Bloomberg Businessweek reported that after an exhaustive investigation by federal agencies, the hack appeared to have been an attempt by a foreign intelligence agency. A more foreboding sign about the October 2010 attack came when experts said the malware code was designed to cause damage, Businessweek added.
The attempt against the Nasdaq was stopped, yet the attack underscored the vulnerability of financial exchanges to digital assault. According to the report, Secret Service officials had once contacted the stock market with evidence that Russia-based cybercriminals hacked the Nasdaq, and that it could be related to the 2010 incursion. But other investigators doubted the link to Russia, Businessweek said.
Asked about the connection, Russian Embassy spokesman Yevgeniy Khorishko told the magazine: "It is pure nonsense that it is not even worth commenting on."

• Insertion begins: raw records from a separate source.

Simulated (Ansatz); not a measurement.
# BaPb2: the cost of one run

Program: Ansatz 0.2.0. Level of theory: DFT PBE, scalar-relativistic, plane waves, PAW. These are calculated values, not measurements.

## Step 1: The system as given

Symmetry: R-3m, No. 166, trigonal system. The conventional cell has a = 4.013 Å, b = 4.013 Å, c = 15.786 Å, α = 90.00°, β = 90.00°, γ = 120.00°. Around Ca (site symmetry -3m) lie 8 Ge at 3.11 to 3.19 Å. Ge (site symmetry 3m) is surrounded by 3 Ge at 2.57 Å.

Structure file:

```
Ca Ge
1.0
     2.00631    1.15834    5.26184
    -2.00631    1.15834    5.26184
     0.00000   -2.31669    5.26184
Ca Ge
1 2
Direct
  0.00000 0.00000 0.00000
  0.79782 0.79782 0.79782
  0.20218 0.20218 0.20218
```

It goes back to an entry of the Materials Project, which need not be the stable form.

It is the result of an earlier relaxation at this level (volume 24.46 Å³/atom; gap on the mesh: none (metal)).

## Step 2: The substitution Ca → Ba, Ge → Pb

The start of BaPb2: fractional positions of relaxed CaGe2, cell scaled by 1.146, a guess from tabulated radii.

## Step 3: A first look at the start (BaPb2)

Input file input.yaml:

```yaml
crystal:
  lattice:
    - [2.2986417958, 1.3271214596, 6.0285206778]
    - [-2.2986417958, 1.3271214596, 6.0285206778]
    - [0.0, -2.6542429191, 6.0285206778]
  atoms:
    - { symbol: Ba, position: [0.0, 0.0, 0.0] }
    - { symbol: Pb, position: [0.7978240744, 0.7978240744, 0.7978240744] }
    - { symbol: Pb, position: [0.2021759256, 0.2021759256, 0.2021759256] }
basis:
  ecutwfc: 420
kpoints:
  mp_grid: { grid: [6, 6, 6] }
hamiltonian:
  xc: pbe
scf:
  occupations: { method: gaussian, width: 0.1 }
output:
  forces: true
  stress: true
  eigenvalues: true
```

In a statement to the magazine, the Nasdaq said the malware had been discovered during "a routine scan" and that the incursion was limited. "We have no information anything was taken," the stock market told the publication.
House Intelligence Committee Chairman Mike Roger, R-Mich., told Bloomberg that "a nation-state" was behind the attack, "and it's not crystal clear what their final objective is."
"The bad news of that equation is, I'm not sure you will really know until that final trigger is pulled," Rogers said. "And you never want to get to that."